Canada introduced legislation Monday to implement a "national freeze" on the sale and purchase of handguns as part of a gun control package that would also limit magazine capacities and ban some toys that look like guns.
The new legislation, which resurrects some measures that were shelved last year amid a national election, comes just a week after a gunman killed 19 children and two teachers in their classroom in Uvalde, Texas.
Canadian Prime Minister Justin Trudeau told reporters the new measures were needed as gun violence was increasing.
"We need only look south of the border to know that if we do not take action firmly and rapidly it gets worse and worse and gets more difficult to counter," he said.
The handgun freeze would contain exceptions, including for elite sport shooters, Olympic athletes and security guards. Canadians who already own handguns would be allowed to keep them.
Authorities do not expect a run on handguns in anticipation of the freeze, in part because they are so heavily regulated already, an official said in a briefing.

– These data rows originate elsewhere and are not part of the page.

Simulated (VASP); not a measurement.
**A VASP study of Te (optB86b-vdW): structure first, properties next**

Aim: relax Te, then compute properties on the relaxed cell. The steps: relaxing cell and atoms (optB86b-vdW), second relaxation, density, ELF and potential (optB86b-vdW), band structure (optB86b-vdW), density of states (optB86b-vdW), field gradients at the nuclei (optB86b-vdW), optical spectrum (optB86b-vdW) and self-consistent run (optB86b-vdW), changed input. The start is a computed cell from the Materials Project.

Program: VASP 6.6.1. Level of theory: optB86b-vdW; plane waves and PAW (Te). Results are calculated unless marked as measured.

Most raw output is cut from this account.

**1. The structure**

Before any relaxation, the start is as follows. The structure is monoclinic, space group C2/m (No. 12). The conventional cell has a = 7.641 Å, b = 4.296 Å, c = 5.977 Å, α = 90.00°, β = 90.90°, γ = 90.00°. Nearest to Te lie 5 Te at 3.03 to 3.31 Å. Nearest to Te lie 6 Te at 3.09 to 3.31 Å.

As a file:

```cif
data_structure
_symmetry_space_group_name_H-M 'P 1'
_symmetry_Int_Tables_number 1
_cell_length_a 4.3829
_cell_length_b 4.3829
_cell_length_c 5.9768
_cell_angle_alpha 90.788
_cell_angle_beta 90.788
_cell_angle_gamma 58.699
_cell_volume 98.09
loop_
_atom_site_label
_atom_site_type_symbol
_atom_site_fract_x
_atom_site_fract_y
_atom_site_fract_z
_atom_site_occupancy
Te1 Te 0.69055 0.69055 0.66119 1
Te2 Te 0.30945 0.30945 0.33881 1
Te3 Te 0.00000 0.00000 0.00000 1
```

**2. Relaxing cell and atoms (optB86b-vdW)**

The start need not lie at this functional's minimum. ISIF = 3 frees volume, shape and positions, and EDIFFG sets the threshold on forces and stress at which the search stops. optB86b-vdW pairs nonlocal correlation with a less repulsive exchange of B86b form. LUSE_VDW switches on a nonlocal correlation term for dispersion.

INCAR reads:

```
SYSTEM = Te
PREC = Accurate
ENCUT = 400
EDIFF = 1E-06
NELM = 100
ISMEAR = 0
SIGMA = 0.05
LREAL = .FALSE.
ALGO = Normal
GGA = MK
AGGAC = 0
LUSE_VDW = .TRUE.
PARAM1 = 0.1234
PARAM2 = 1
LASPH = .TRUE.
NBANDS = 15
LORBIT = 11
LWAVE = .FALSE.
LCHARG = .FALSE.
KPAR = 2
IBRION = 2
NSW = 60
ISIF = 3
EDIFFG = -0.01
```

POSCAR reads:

Canada has stronger gun legislation than the United States but while its gun homicide rate is less than one-fifth of the U.S. rate it is higher than that of other rich countries and has been rising. In 2020 it was five times Australia's rate.
The rate of each for 2020 and 2017 was the country's highest since at least 1997, according to Statistics Canada.
Canada banned the sale and use of some 1,500 models of assault weapons, like the AR-15 rifle, two years ago in the wake of a mass shooting in Portapique, Nova Scotia, a move some firearms owners say they are contesting in court. Speaking alongside Trudeau, Public Safety Minister Marco Mendicino confirmed the "imminent launch of the initial phase" of a program to buy back and compensate owners of such weapons.
While the Liberals have a minority of seats in Parliament, the legislation could pass with the support of the left-leaning New Democratic Party.
The planned legislation would prevent anyone subject to a protection order or who has engaged in domestic violence or stalking from obtaining or keeping a firearms license.
It will also require long-gun magazines to be permanently altered so they can never hold more than five rounds and will ban the sale and transfer of large-capacity magazines.
The new laws would also ban some toys that look like real guns, such as airsoft rifles. Last week Toronto police shot and killed a man carrying a pellet gun.
"Because they look the same as real firearms, police need to treat them as if they are real. This has led to tragic consequences," Justice Minister David Lametti told reporters.
Tom Stamatakis, president of the Canadian Police Association, welcomed some of the moves, such as the "red flag" provisions in the case of domestic violence, and said he would like more information on enforcement and resources for measures such as the handgun freeze.
He completely supported a crackdown on fake guns, which he said were a "big challenge."
"You cannot distinguish between what's a replica firearm and what's a real firearm, particularly when these incidences involving replica firearms occur often in very dynamic, quickly evolving circumstances."
Rod Giltaca, the head of the Canadian Coalition for Firearm Rights, said the handgun freeze was "absurd." He said authorities were not using the tools they already had to tackle gun violence, such as calling people listed as references on gun license applications.